Somewhere in the bottom drawer of my entertainment center, sandwiched between decks of playing cards and my Boggle game, is a foot-long piece of pear wood that keeps me humble. Given to me by an old friend and coworker, Joe Hunter, it is the third and last run-in I had with a member of the recorder family. Joe was one of those maddening people who could pick up an instrument and, after a few moments, play with blinding virtuosity.

After months of practice, during which I was only able to manage weak scales and the hymn-tune “Hyfrydol,” I slipped the recorder into its brown plastic sleeve, never to be touched again. I was helped in this determination by the piteous wails of my black cat, Blanche; everyone’s a critic these days, but few are as perceptive as was she. I shall advert to the subject of recorders and wailing in just a few moments, but I do think that even Blanche might have managed a purr at last Friday’s Parthenon performance by the Centennial Recorder Consort.

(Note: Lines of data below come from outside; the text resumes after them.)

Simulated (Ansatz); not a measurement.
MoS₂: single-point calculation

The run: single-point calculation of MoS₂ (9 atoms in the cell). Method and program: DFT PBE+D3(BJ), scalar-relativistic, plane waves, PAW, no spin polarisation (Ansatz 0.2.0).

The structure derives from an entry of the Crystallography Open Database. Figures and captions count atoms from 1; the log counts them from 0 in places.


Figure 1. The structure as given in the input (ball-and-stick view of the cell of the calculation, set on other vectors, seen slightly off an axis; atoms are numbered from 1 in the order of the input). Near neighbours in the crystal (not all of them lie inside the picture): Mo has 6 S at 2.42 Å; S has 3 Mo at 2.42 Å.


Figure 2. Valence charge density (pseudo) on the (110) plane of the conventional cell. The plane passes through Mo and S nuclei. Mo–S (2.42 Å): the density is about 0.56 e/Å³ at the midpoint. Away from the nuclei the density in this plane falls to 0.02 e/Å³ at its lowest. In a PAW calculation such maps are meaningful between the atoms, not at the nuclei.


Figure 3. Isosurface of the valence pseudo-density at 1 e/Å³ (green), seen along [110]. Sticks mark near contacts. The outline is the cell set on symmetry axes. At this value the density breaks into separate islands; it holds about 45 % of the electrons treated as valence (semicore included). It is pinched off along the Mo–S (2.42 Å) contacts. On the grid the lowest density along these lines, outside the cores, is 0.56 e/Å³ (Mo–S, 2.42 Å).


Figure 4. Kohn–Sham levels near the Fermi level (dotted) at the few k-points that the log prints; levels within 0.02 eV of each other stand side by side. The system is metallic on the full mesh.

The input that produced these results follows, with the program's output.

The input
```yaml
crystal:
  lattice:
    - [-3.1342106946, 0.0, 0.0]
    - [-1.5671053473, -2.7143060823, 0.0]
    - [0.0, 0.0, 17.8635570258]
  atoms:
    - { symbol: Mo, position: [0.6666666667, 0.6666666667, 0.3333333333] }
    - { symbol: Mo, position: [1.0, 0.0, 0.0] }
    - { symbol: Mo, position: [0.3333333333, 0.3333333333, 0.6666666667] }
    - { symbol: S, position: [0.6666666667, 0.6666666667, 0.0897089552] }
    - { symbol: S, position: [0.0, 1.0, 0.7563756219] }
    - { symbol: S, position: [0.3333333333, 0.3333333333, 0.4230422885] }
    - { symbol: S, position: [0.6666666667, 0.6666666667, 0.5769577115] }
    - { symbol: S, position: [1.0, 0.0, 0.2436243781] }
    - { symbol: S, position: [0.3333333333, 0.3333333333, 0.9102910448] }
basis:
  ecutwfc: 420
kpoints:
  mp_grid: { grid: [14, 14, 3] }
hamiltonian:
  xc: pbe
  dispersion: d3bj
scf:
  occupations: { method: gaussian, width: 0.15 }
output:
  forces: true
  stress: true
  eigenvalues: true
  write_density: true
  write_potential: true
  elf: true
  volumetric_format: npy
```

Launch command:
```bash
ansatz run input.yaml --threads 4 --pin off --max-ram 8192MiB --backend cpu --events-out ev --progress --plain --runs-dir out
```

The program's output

During the end of the Baroque era, when the recorder was supplanted by the modern transverse flute, these instruments were often referred to as flauti dolci—sweet flutes. I have seldom heard these flutes sound any sweeter than they did in the Parthenon’s ethereal acoustic. Because the decay time in the building is so long, the Centennial folks wisely chose to de-emphasize pieces that were filled with razzle-dazzle virtuosity. Likewise, they slowed the rest of their selections to tempi compatible with the building’s acoustic. This was plainly evident in the concert opener, a stately performance of an intrada by Johann Pezel. Like several numbers on the program, this was originally an element in a suite for brass, but it worked because it’s a very relaxed “entrance” number.

As a group, the pieces by J.S. Bach came off best; they involved the many ranges of the recorder family and allowed the consort to split into smaller groups for some intimate performances. The “Aria” from Cantata No. 46 afforded its two performers some fine, florid playing with crisp trills and a freedom from screechy, overblown notes. The “Invention in A Minor” was marked by excellent interplay between its performers and an ethereal sound that rivaled that of the glass harmonica. The most ravishing number in the set, however, was the “Fuga VII.” More than any other piece in the concert, it took advantage of a peculiar sound phenomenon: When legato notes were played on the bass recorders, they seemed to come from everywhere at once. This velvet background of sound was a perfect foil for the arabesques of counterpoint in the foreground.

The rarely encountered Quintet in F by Johann Pepusch—the arranger and composer for the music of Gay’s Beggar’s Opera—also benefited from a lack of ornamentation. Pepusch is often looked upon as a kind of junior Handel, but this quintet was clearly transitional or even early classical in style. Again, the slow passages, especially the lovely bell-like opening largo, came across best. The sharper phrasing of the allegro and presto sections suffered due to a combination of less-than-ideal performance choice and building acoustic. The concluding presto, no matter its tempo, remained arresting because it sounded so much like an early work of J.C. Bach, Mozart’s greatest musical mentor.

An allegro from the “Canonic Sonata No. 1” by Telemann and a suite from the Water Music by Handel fared the least well. Although the voice leading in the Telemann was especially apt, the CRC’s performance suffered from soggy ornamentation. This same problem also plagued the Handel. The pace lagged so much that trills, grace notes, and staccato passages were rendered limp. Even the slow passages suffered here—the “Lentement,” a particularly caressing siciliano, was reduced to a plodding dirge.

The final item on the program, Robert L. Dorough’s “Eons Ago Blue,” gave the consort its chance to wail. Dorough is a blues and jazz pianist, and the gutsy section that opened this bluesy piece was particularly well done. The CRC managed that lonesome train-whistle sound to a fault, but the rest of the performance lacked that freedom within the bar and the relaxed approach to phrase that mark a really good blues singer and a knowing jazz vocalist.

I know this can be done with recorders—and done well—because it was one of the most remarkable accomplishments of my recorder-playing friend Joe Hunter. He would join his blues recorder to my neighbor Kreis White’s guitar in evenings that would make anyone feel low-down. Blanche never attacked this duo—I told you she was a discerning critic.